UK | 2002
Matthew Kneale’s fifth novel, English Passengers was shortlisted for the Booker Prize and received the 2000 Whitbread Writer’s Award. He lives in London.
I arrived at Santa Maddalena on a stormy day in February in a state of some desperation. I was trying to begin a novel. This may sound simple enough, but I had been trying to begin it for almost two years. It was not that I could not start. Quite the opposite. I had started far too much, and had written opening paragraphs and pages by the dozen, featuring different characters, locations, and dramas, none of which felt right. I had almost finished several first chapters, only to find each seemed to disintegrate before my eyes. What made this all the more annoying was that much the same thing had happened with my previous novel, which ended up taking seven years. I had no wish to go through that again. The previous months had been distracting ones, when we repeatedly moved home, and country, and had the excitement and chaos of a new baby. I had got into bad habits, almost forgetting how to work. Most of all I needed some silence, to force myself to concentrate.
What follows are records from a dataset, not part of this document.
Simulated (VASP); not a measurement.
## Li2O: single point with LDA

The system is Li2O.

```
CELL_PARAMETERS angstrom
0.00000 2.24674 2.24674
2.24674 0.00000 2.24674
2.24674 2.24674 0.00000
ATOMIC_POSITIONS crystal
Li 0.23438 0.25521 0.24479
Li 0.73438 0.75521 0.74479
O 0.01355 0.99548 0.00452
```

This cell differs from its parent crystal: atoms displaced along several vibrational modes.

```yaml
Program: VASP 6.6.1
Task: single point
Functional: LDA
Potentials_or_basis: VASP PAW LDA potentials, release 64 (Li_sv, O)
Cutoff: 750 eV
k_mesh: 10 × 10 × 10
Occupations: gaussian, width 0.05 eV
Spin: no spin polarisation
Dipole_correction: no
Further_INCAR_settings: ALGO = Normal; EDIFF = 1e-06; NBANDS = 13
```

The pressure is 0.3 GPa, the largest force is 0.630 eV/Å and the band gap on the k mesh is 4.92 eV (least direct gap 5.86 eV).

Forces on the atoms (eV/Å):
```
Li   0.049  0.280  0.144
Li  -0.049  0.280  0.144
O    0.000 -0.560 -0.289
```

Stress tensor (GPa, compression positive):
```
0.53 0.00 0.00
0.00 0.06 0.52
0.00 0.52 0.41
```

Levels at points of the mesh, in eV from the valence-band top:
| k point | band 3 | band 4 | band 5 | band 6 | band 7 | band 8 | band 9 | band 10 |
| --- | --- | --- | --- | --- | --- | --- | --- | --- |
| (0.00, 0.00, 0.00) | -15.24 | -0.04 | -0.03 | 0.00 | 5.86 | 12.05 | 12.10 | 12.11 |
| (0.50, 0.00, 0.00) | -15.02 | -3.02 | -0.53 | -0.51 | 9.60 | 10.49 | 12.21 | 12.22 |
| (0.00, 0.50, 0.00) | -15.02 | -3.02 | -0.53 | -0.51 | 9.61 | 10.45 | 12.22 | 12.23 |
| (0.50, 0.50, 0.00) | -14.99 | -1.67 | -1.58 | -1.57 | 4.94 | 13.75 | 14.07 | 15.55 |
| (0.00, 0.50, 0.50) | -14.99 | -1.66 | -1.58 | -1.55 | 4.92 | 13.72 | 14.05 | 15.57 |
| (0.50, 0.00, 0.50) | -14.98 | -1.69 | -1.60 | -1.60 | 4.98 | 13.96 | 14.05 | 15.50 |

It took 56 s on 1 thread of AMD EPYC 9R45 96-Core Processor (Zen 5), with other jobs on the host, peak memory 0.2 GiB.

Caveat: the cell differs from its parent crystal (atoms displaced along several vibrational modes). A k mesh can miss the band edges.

If anything could do the trick, I quickly saw, it was Santa Maddalena. I was given a wonderful room to work in, at the top of the medieval tower, full of pre-Colombian figures, with a Miro on the wall, and a desk spacious enough to take any number of pages of jotted notes and bits of novel. Here was silence, with not a sound aside from birds and weather. Also there were long walks, through the forest and along the chasms, perfect to get the circulation gently flowing. By the time dinner came I was more than ready for some human company, in the form of the other three writers and our delightful hostess Countess Beatrice von Rezzori, who – with her greatly admired novelist husband Grisha – had created this haven, and who treated us to a wealth of fascinating stories about the art world, and of writers who had preceded us.
On the Monday I began. On the Tuesday I abandoned. On the Wednesday I began again. On the Monday I abandoned. And so on. I think in all I tried and despaired four times before, finally, I got going. But I did get going. That I did so at all was thanks to Santa Maddalena, as only that peace and isolation would have allowed me to persevere when everything went wrong.
Not that my stay was all serious. Along the way there were day trips to Florence and Arezzo, and expeditions to excellent local restaurants. There were the many delightful guests of the Countess who visited for dinner. There were evenings when we four writers read our work to one another and then, to recover from the shock, drank large quantities of wine. There was an afternoon purchasing excellent green tinged olive oil from the nearby farm. There was the delight of being in such a beautiful place as winter turned to spring.
Most of all, though, Santa Maddalena allowed me to take the train to Florence with a sense of work achieved, for the first time in many long months. For that I offer my heartfelt thanks.